Good ol' Days ... maybe not so

                        WRANGLING ON THE RANGE #44
THE GOOD OLD DAYS NOT....
     While reading the first chapters of Laura Hillenbrand's book
"Seabiscuit - An American Legend" one thing really hit me between
the eyes. The account of the teen jockeys in the 1920s and 1930s
and how most were treated by horse trainers, race horse owners
and the world of horse racing, is to put it mildly "shocking" and
to put it bluntly "a criminal disgrace" that people today would
be put in jail for, or exposed on the "investigative" programs
like "60 Minutes" or "20/20" or "Dateline."
     This phrase and saying about "the good old days" is a hollow
bleating lie in many ways, it sure was for those jockeys, the
majority of them anyway.
     And when you consider all the other inequities, the racial
discrimination of the USA, between whites and blacks, the average
treatment of women in those days, the power of the employer, the
religious nutty fire and brimstone "burning in hell for eternity"
tent revival preachers, there is no real truth in the phrase "the
good old days."
     Those days were often sobering BAD!     
     Put all that in the context of TWO world wars only 20 years
apart, and the Stock Market collapse; it was anything but "good
old days."  
     Well there was this triangle of three unlikely men coming
together as a team, with this unlikely very ordinary looking
small horse, who did give the world something to cheer about, get
inspired about, get happy about, get excited about. And that's
what Hillenbrand paints the picture for you in detailed
technicolour, in her book on the newsiest news of the last years
of the 1930s.
QUARTER HORSE SPEED:
     Quoting from Hillenbrand's book: "In 1991, George Pratt,
PhD., of the Massachusetts Institute of Technology used high
speed cameras, race films, and computer analysis to gauge the
speed of a high-class quarter horses at Los Alamitos Racecourse,
recording a top speed of 52 1/2 miles per hour for one horse.

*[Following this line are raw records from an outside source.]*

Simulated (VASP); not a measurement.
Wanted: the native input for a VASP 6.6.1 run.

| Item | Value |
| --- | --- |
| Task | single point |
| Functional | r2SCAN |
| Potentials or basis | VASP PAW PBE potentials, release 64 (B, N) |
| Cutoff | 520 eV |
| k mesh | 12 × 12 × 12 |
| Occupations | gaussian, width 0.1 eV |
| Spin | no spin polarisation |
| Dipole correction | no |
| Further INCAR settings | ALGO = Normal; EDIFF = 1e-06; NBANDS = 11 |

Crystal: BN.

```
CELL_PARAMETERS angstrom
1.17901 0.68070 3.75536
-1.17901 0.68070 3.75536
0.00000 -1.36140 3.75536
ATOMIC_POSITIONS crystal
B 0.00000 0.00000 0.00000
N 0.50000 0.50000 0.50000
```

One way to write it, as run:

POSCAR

According to Pratt's analysis, quarter mile world record setter
Truckle Feature had a peak speed of just under 80 feet per
second, or 54 mph. Note that this reflects top speed, not average
sped over a distance, which would be slower.
End quote
     Now, I have to take this with a might big lump of salt. Next
time you are out driving your car, safely of course, mark 52 and
1/2 miles per hour. Can ANY horse really go that fast? 
     You can do all kinds of things in a lab, with this gadget
and that gadget, and come up with things that in the reality of
the real world is HUMBUG and does not play itself out as the lab
tech stuff would indicate.
     It's like this. I could when a young guy, do say two yards in a
1/5 of a second, maybe a 1/10 of a second (oh yes I was the
fastest sprinter in my high school, and only lost one race in
four years in the inter-school Track and Field meet events, in the 100
and 220 yard sprint races). So what I could do in a 2 yard time,
multiplied by whatever this Professor did, could give an inflated
so-called technical time per hour of ... whatever.
     It's all PHONEY. It's all playing with machines and figures
in a lab. Few horses can reach 40 miles per hour, at any time,
maybe some can get up to between 40 and 45 miles per hour for
part of the race. 52 and 1/2 and 54 ..... as John Stossel would say,
give me a break!
     If a horse can do 10 feet in 1/10 of a second, it would have
to do 8 of them in a second to move 80 feet per second. Now stop
and look next time you see a timing machine, notice haw fast the
1/10th of a second go to complete 10 of them, to make a second -
they fly by. Then think of a horse in gallop mode doing slightly
less (having to do 8 and not 10) of those strides - 8 and not 10
in one second. See how fast those 1/10 second shoot through to
make one second in those second and 10th timer clocks. You blink 
(maybe two quick blinks) and those tenths of a second have gone.
     A quarter mile is 440 yards which is 1320 feet. The world
record is near enough 20 seconds. Divide 20 into 1320 and you get
66 feet a second. Actually the record is nearly 21 seconds
(specifically 20.71) so it is less than 66 feet a second.  
     The idea of 54 mph is ludicrous, but you could I guess come
up with this fancy figure if working it in a lab with fancy
gadgets. You may like to give it a literal try. Get a winning
fast horse lined up with a good flying car from zero to 54 miles
an hour car. Line them up and hit the gas, get that car to scream
up to, for any part of the race, 54 miles an hour. See if your
world class speed horse can ever get close to 54 miles an hour.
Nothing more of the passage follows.